Farm & Coast Market to expand to new production facility

Jan 16, 2022

Dartmouth’s Friendly neighborhood market is making a local expansion.

Farm & Coast Market, a Padanaram mainstay for the last five years, has outgrown its modest kitchen and is expanding to a new location in the old Friendly’s building at 631 Dartmouth St.

“We’re busy enough that we needed a larger kitchen,” said General Manager Jodi Cote. “We knew after a couple of years we were going to outgrow our production space.”

She explained that while the new facility won’t be a retail space, customers will notice the difference in the increased variety — and better availability — of items at their Bridge Street location.

“It will give us an opportunity to do some new items,” said Cote, noting they were considering adding homemade ice cream, seafood and more ready-to-cook meals to their offerings, as well as a few other things “that we’re keeping a secret for now.”

Apart from more stock and new products, Cote said Farm & Coast will also look to grow its catering business — where they believe they’ll have the capacity to cover larger events like weddings — and other initiatives like cooking classes, private dinners and full-course takeaway meals.

“We’re very in tune with what the customers are saying and then we react to it,” she said, explaining that they will surely find new ways to use the space that they haven’t considered yet.

The new production facility is currently being extensively remodeled after sitting vacant for about 10 years, according to Cote.

“We had to basically gut it,” said Cote. “But we hope to be moved in by May.”

When finished, the facility will double the current kitchen space, triple the cooler space and house the company’s offices and storage, she said.

The renovation is being managed by Dartmouth-based contractor R.P. Valois, which Cote said is in line with Farm & Coast’s commitment to keeping its business as local as possible.

“We want to be the community place so we try to hire as locally as we can,” she said. “That was our mission since we started and that’s just going to continue.”

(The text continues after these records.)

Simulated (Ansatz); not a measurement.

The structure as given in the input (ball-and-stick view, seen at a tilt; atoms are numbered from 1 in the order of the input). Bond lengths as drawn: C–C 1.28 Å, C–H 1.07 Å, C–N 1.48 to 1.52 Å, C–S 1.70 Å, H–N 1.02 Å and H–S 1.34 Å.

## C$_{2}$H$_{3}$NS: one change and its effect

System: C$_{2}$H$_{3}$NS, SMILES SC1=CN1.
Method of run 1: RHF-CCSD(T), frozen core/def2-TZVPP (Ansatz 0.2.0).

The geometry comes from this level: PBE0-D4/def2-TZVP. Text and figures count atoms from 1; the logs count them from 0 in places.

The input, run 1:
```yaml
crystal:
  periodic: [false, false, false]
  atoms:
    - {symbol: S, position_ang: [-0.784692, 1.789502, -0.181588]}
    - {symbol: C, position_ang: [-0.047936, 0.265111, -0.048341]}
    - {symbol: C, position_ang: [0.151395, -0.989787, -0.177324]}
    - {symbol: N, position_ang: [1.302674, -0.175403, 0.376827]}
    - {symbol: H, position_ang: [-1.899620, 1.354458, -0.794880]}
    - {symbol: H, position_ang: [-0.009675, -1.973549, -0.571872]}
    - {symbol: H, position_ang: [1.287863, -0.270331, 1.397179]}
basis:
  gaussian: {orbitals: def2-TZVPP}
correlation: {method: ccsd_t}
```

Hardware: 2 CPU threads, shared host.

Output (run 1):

Cote said that while the company’s owner, Per Lofberg, lives in Dartmouth, he is originally from Sweden and started the business on the old-world philosophy of a face-to-face, community grocery.

“The idea of the market — and why we called it Farm & Coast — is because we wanted it to go back to the times where you used to go to the butcher shop to get your meat and to the bake shop to get your bakery goods,” said Cote. “We wanted to tie that all together, almost like a little farmers’ market under one roof.”